05 Demonstrator and Cart

05 Demonstrator and Cart#

Aim#

To show an example in which only conservation of momentum predicts how the demonstration ends.

Subjects#

1N20 (Conservation of Linear Momentum)

Diagram#

../../../../../_images/figure_071.png — Fig. 170 .#

Equipment#

Light cart, easy rolling.
Heavy weight (\(25\mathrm{~kg}\)).
An assistant to the demonstrator.

Presentation#

The cart is placed centrally in front of the lecture hall. From one side the demonstrator and his assistant walk together towards the cart. Arriving at the cart the demonstrator steps on it, his assistant keeps on walking. The students will observe that the demonstrator still has the same speed; he keeps pace with the still walking assistant. The heavy weight is placed on the cart (see Diagram). Again the demonstrator and his assistant start walking towards the cart and on arrival the demonstrator steps on it (the assistant keeps on walking). Now the students will observe that the cart+demonstrator has a lower speed; the still walking assistant being his reference.

Explanation#

The cart \((m)\) and demonstrator ( \(M\) ) is considered as one system. Before he jumps on the cart the total momentum equals \(M v\). After he is jumped on it the total momentum equals

\[(M+m) v\]

So:

\[v^{'}=\frac{M}{M+m} v\]

When the cart is light: \(v^{'}=v\) (the first part of the demonstration).
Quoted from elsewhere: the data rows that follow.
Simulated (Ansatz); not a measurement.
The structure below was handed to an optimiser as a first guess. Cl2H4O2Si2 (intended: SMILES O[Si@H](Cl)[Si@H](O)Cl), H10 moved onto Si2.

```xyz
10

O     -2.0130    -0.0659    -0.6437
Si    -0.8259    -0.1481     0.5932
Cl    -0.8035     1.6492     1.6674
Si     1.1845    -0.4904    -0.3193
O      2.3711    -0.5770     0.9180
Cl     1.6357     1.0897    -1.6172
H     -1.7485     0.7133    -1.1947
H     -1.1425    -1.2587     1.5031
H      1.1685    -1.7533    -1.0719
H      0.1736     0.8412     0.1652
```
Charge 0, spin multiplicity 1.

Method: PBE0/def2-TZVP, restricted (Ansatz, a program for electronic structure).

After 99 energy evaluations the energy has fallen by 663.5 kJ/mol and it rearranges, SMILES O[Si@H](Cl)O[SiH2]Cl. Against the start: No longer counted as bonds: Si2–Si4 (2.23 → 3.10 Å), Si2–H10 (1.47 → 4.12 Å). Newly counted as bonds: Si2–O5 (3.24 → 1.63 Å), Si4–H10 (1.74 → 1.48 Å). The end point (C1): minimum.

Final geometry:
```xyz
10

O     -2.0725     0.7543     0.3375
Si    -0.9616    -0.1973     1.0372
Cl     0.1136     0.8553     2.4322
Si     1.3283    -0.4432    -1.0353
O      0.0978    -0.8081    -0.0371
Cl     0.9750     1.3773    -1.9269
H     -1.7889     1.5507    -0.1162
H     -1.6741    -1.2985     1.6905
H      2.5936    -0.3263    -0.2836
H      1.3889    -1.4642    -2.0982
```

When \(m\) cannot be neglected \(v^{'}\) will be smaller than \(v\).

Remarks#

When you step on the cart you easily give it an extra push. This should not happen. Some practicing is really needed before showing it to an audience!
\(\quad v^{'}\) is calculated using conservation of (linear) momentum. As can be shown there is no conservation of (kinetic) energy ( \(K\) ) in this demonstration:

Before jumping on the cart: \(K=\frac{1}{2} M v^{2}\).

After jumping on the cart: \(K=\frac{1}{2}(M+m) v^{2}\), and substituting \(v^{'}\) will give:

\(K=\frac{M}{M+m} \frac{1}{2} M v^{2}\).

While jumping on the cart part of the energy is lost in friction. (When there would be no friction then you would glide over the cart and leave it undisturbed.) This all shows that conservation of energy cannot be used in calculating \(v\) :

(In our demonstration \(M=75 \mathrm{~kg}\) and \(\mathrm{m}=25 \mathrm{~kg}\). Conservation of momentum gives \(v^{'}=\frac{3}{4} \nu\), while applying conservation of energy gives \(v^{'}=\sqrt{\frac{3}{4}} v=0.87 v\) which is wrong.)

In calculating energy before and after it is of course possible to show how much energy is “lost” in friction.

Sources#

Borghouts, A.N., Inleiding in de Mechanica, pag. 92-93
Mansfield, M and O’Sullivan, C., Understanding physics, pag. 126-127
Roest, R., Inleiding Mechanica, pag. 118-119